Members of the UK parliament are urging their government to halt military supplies to Saudi Arabia until an international independent inquiry into their actions in Yemen is completed. The pressure came following a letter from aid agencies to Secretary Justine Greening of the international development select committee calling for the withdrawal of UK’s opposition to an inquiry into alleged abuses of humanitarian laws in the war torn country.
Pressure on Riyadh, over the bombings carried out by the military coalition it is leading, increased after a leaked UN report stated that some actions of the Houthis and the coalition forces could be considered as crimes against humanity. Committee Chairman Stephen Twigg stressed the need for “an independent, international fact-finding mission to uncover the truth. Until then we should cease selling arms to Saudi Arabia.”

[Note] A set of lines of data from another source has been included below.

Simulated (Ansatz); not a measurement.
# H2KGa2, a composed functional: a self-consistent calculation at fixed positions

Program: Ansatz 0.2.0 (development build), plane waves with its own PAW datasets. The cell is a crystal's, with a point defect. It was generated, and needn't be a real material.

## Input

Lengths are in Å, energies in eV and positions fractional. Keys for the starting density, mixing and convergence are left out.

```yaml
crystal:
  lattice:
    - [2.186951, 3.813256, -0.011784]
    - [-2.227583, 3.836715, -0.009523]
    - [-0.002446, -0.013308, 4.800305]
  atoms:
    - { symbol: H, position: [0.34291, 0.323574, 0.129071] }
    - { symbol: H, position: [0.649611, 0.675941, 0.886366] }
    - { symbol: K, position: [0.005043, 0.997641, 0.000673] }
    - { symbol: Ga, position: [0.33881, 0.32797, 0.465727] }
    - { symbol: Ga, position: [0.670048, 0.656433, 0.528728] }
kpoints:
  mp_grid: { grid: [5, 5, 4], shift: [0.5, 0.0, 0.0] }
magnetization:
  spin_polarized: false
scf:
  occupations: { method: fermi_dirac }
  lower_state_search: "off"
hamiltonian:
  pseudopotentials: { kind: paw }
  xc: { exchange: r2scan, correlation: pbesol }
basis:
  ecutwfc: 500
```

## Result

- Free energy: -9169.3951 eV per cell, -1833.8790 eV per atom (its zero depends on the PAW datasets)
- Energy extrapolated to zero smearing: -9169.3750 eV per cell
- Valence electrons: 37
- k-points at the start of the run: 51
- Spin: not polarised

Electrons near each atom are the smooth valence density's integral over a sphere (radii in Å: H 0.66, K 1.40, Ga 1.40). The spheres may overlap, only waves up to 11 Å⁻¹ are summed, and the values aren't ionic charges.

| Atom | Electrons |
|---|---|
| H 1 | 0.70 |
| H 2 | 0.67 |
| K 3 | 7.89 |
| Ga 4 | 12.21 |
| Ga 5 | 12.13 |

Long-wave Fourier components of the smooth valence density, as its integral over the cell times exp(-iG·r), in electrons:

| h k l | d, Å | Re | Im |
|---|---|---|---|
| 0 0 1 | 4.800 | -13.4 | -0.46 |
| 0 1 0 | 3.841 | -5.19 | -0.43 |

MPs told The Guardian that they “received evidence that close to £3billion worth of arms licenses have been granted for exports to Saudi in the last six months. This includes £1bn worth of bombs rockets and missiles for the three-month period from July to September last year – up from only £9m in the previous three months.”
The committee in the U.K parliament is asking the government to suspend exportation licenses but that is unlikely to hurt the oil rich country because U.K is not its main source of supply. Riyadh is preparing to buy $1.29billion of arms from the US as it continues its war to reinstate Hadi as the president of Yemen.
Saudi Arabia has always stressed that it is fighting against terrorism and foreign minister al-Jubeir stressed in a recent column that al-Qaeda, ISIS and Iran are all contributors of the global terrorism which Riyadh is determinedly fighting.